Hitting the books: Composting!
Winters on the tiny farm have always been a time for research and a bit of book learning. My first two seasons were crazy for reading, especially the winter before Year 1, when I had four months to pick up enough, from zero knowledge, using books and the Net, to map out the initial one-acre plot, order seed, get some gear, and “pass” the initial organic certification inspection, in order to start the market garden that spring. That was fun!
Over the last six years, though, a curious thing happened. My original urge to find out how everything worked, to soak up endless technical detail, full of labels and scientific explanations, died down quite a bit—often I’d rather watch a squash decay than read about it…
It seemed more fun to find specific, practical solutions on the farm: how to fix this or improve that. At the same time, I’ve become more and more aware of the growing process as a whole (and really, how relatively little I have to do with it…), not so concerned about its parts. It’s a little hard to explain, though real easy to feel. Maybe it’s just…a phase!
MEANWHILE, this year, Year 7, is a bit of a shake-up. Compared to the old farm, the new farm is pretty bare-bones. One big change: I don’t have the tons of well-aged, almost completely composted cow manure that was available there.
Every year, I made manure-based compost in 50′ (15m) windrows, incorporating crop residue and culled veggies, turning it with the tiny tractor, checking it out, but it wasn’t CRITICAL to fertility. A fall spreading of fine, on-farm, composted manure always did the trick!

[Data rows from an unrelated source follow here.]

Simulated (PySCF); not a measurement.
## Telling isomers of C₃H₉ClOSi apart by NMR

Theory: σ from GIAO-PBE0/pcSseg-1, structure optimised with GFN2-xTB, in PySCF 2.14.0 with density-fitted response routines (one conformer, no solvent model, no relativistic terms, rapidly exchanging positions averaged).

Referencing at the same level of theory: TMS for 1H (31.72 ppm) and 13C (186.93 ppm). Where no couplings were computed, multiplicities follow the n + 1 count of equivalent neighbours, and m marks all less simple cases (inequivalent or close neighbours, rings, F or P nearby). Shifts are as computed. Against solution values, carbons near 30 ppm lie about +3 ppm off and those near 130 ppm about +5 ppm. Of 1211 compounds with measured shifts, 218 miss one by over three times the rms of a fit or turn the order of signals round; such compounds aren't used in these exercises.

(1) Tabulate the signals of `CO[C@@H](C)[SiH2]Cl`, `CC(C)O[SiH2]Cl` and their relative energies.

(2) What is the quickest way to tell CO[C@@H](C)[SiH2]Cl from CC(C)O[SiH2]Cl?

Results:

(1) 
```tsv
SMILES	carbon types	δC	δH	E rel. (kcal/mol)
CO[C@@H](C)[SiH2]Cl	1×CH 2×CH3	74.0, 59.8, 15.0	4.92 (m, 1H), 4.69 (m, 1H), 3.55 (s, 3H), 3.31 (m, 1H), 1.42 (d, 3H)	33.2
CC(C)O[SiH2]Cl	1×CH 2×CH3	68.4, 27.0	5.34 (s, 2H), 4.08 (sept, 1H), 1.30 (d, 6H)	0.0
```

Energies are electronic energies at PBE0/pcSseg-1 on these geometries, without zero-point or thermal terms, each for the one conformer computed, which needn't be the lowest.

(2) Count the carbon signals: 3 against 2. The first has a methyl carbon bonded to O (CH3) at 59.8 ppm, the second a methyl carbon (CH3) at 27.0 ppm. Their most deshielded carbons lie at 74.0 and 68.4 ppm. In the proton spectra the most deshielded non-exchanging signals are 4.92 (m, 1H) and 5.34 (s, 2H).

Now, with no on-farm animals yet (chickens to come first!), and no prospect of generating huge amounts of manure, compost that relies more on plant sources will be my new friend. Composting and green manure are on my mind.
New necessities require…new learning! So along with everything else over the last 2-3 months, there’s been a more intense hitting of the books, thinking over, chatting, scouring the Net. It’s not exactly like starting over, but it’s definitely…FRESH. I’m excited. More as it happens!